With the ever-evolving demands on IT operations, it has become increasingly difficult to deliver technical services in a timely manner. The chief reason being that IT staff are overwhelmed by labour intensive, day-to-day operations due to the complexity of multitier, hybrid application stacks, constantly changing industry regulations, and increased security threats. The burden of repetitive, manual tasks affects productivity and innovation for IT staff and business users alike.
While technology itself continues to develop at an incredible pace, IT as a business function has become slow to evolve because many organizations struggle to use automation effectively enough to free up time and budget for value enhancing, innovation initiatives. However, there is hope. By automating workflows across applications, platforms, and tools to orchestrate critical activities for compliance and security, IT resources can spend more time focusing on adding innovative technologies that enable competitive advantage for the company. To ease this dynamic, IT organizations need to implement automation into event remediation. The purpose of this blog is to describe the opportunity automation can deliver into event remediation, describe a best practice for achieving it, and share an example of how it helped a large US financial services company.
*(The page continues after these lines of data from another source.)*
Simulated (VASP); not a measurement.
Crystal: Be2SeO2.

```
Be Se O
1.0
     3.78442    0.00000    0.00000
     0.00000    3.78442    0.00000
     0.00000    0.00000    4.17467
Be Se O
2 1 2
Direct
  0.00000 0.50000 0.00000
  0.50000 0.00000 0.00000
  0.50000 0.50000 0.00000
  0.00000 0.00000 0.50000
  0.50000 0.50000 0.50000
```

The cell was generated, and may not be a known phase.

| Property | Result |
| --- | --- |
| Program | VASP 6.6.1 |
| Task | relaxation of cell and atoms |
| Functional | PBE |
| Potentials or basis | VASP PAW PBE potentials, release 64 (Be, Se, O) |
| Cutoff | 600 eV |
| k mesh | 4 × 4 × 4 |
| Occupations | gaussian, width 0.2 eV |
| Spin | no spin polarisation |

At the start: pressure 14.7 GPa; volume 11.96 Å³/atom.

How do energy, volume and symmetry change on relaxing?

The Scope of the Opportunity
Based on the Smartsheet report, you can see from the statistics above the average IT professional is bogged down in repetitive tasks that preclude them from spending as much time on innovation as the business and they as individuals desire. This is true in any company across all industries. At BMC, we are being asked to help customers navigate and implement automation technology as well as reconfigure the people, processes, and data flows to help reduce this burden and better benefit from it. Through our work with clients, we have found that the automation benefits are higher when large repeatable activities of operational tasks, such as patch management, release and change execution, application deployment, and service fulfilment, are identified and automated thereby saving quality time of the workforce to work on more strategic projects by streamlining complex operations.
Best Practice for Automating Remediation
There are three key factors to ensure an effective implementation of automating event remediation:
- Defining the Scope of Automation
- Selecting the Tool to Perform the Automation
- Key Steps to Ensure Success
Defining the Scope of Automation: Automating remediation is most effective when the scope of automation tasks has been broadly classified and then subdivided into smaller tasks based on certain factors such as time and level of re-occurrence so that some business value can be derived from this implementation.
Selecting the Tool to Perform the Automation: The selection of the tools automating remediation should be done based on:
- Their ability to support multiple integrations with other tools;
- Whether the tools can provide role-based permissions;
- Scheduling mechanism;
- Allows code reusability; and
- If they can be used in multi-tier deployments.
Key Steps to Ensure Success: First, a thorough study of the types of events that occur in IT environment needs to be conducted. Know which systems log events and where, and what the events mean. This makes it much easier to understand and define which types of events require additional care, whether it’s human intervention or automated workflows for handling changes or raising incidents. The end goal is to create a simple, streamlined set of workflows to automate and alert your team when more significant events that impact services (or that require human assistance of any type) occur.
For implementing any automation, the common tasks need to be targeted first, for example in case of Database events, it could be Blocked Transactions, Listener issues (Oracle), DB Backup issues, TempDB Space issues or Filesystem issues etc. Then, gather the requirements and subdivide the tasks as independent User stories. Document the process flow requirements for the user stories, this would involve documenting all the commands, scripts, etc. which will be utilized in the automation task. The next step is to decide on the timelines for developing and testing the automation tasks. Along with this, once the automation is in the production environment and based on the feedback provided by the business users, the automation can be further enhanced to keep up with the dynamic business needs. Regular meetings can help track progress on user stories and backlogs.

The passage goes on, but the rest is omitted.